Community Blog Leading with Love
Parashat Beshalach (Exodus 13:17-17:16)
When I first learned the meaning of the words to the popular children’s song “Ring Around the Rosie,” I was horrified. I knew it as a fun little song, sung by happy kids skipping in a circle. Then, I read that the words—“Ring-around-the-rosie/A pocket-full of posies/Ashes, ashes/We all fall down”—are about the bubonic plague. The happy tune belied its deeper and darker meaning.
Shirat HaYam, the Song of the Sea, is similarly complex. In our Shacharit (morning) service, I often sing the words with enthusiasm, focusing on the awe of seeing the sea split and the joy of being set free. But like “Ring Around the Rosie,” Shirat HaYam isn’t all joy and delight.
In Parashat Beshalach, the Israelites stand on the shore, look out at the drowning Egyptians, and sing of destruction: “The deeps covered them; They went down into the depths like a stone…The peoples hear, they tremble; Agony grips the dwellers in Philistia. Now are the clans of Edom dismayed; The tribes of Moab—trembling grips them; All the dwellers in Canaan are aghast.”

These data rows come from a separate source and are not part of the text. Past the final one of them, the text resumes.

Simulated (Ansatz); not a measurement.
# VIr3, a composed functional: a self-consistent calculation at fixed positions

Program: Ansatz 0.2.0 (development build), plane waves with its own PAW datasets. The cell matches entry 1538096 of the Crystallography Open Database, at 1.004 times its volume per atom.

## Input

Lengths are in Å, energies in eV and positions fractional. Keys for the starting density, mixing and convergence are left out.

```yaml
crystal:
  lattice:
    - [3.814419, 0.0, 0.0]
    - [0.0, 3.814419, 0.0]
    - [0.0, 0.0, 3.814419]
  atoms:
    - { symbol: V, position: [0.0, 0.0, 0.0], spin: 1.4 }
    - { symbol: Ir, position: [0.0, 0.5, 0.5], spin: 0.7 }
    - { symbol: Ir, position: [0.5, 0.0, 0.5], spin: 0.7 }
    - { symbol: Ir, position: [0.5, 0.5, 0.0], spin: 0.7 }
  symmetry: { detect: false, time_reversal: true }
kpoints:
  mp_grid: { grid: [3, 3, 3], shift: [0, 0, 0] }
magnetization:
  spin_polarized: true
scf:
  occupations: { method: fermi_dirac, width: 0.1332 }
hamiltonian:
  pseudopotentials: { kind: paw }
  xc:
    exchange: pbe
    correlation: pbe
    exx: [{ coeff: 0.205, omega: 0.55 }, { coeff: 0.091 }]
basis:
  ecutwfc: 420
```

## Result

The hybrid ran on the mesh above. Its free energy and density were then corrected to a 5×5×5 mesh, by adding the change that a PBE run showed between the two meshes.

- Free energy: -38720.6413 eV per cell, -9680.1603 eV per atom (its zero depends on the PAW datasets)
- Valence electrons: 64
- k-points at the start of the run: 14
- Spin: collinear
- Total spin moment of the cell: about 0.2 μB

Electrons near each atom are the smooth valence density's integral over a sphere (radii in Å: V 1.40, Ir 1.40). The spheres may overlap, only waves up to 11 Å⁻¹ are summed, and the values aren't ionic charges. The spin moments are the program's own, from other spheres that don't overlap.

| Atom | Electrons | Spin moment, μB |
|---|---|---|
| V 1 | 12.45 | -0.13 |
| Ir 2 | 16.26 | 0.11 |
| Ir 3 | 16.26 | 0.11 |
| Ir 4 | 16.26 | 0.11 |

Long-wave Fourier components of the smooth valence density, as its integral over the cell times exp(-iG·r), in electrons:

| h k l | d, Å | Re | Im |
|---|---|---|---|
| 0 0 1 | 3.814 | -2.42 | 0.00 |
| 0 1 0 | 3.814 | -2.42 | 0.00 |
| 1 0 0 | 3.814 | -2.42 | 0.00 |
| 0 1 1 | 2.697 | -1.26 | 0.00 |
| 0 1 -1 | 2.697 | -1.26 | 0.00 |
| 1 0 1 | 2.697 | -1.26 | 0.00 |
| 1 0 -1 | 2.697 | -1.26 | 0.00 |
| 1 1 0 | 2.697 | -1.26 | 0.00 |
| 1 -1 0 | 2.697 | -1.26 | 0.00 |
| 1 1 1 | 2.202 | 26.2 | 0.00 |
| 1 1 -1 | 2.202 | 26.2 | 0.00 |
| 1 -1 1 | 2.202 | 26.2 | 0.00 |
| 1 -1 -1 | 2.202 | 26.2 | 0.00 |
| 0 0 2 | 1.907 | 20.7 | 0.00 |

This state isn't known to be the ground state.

I look at the lyrics of Shirat HaYam, recorded in Parashat Beshalach, and I think: Why?! Why did the Israelites sing these words, at this moment? The Israelites saw the Egyptians subjected to plagues in Egypt, but they didn’t burst into song then.
Dr. Aviva Zornberg suggests that Shirat HaYam was a song motivated by sheer terror. As Zornberg puts it, “Terror, anguish, the knowledge that their lives tremble on the verge—these are the modes in which the Sages convey the experience of those ominous corridors.” Zornberg writes that at the crossing of the sea, “Rather than rejoice at their enemies’ pain, [the Israelites] see themselves mirrored in it” (Zornberg, 214). Zornberg refers to their physical vulnerability, but I wonder if the Israelites saw themselves mirrored in the Egyptians’ mental vulnerability as well.
They see Pharaoh and his people and their chariots. They see not just this single oppressor but this nation of oppressors who, when faced over and over again with the opportunity to let the Israelites go, did not change their minds. They see this and they think:
We are mirrored in them.
We are not separate from them.
We too could become the oppressors.
The Israelites witness the Egyptians’ struggle, and they sing to convey their fear of becoming the very people that oppressed them. They do not sing solely of the Egyptians’ demise, but invoke images of God’s love and mercy:
נָחִיתָ בְחַסְדְּךָ עַם־זוּ גָּאָלְתָּ נֵהַלְתָּ בְעָזְּךָ אֶל־נְוֵה קָדְשֶׁךָ׃
In Your love You lead the people You redeemed; in Your strength You guide them to Your holy abode (Exodus 15:13).
When they sing this line, the Israelites are no longer in Egypt; they are now endowed with the ability to make their own choices and to lead. The 13th century commentator Chizkuni points out that נָחִיתָ (you guide) נֵהַלְתָּ (you lead) are both written in the future tense. I wonder if perhaps this is reflective of the Israelites’ vision for the future. With their newfound freedom, the Israelites commit to a future of embracing and emulating a God of love. They sing of the drowning of the Egyptians in the past tense (e.g. Exodus 15:4), putting this in the rearview mirror and hoping that they can be better than their enemies.
If the continual legacy of Shmot is that we, “shall not wrong a stranger or oppress them, for we were strangers in the land of Egypt,” (Exodus 22:21), then Shirat HaYam is the deep, musical cry that expresses this. Shirat HaYam is the moment when the Israelites say, “We have been oppressed, and now we are free, and we will use that freedom for good.”
The gorier words of Shirat HaYam belie its fear-filled and loving undertones. It is not a song that conveys one thing, but a song of awe, hope, and vision. With its words now embedded in our daily liturgy, we can carry on the Israelites’ commitment and promise: May we not become the oppressors that we fight. May we not let power get the best of us. And may we always, always lead with love.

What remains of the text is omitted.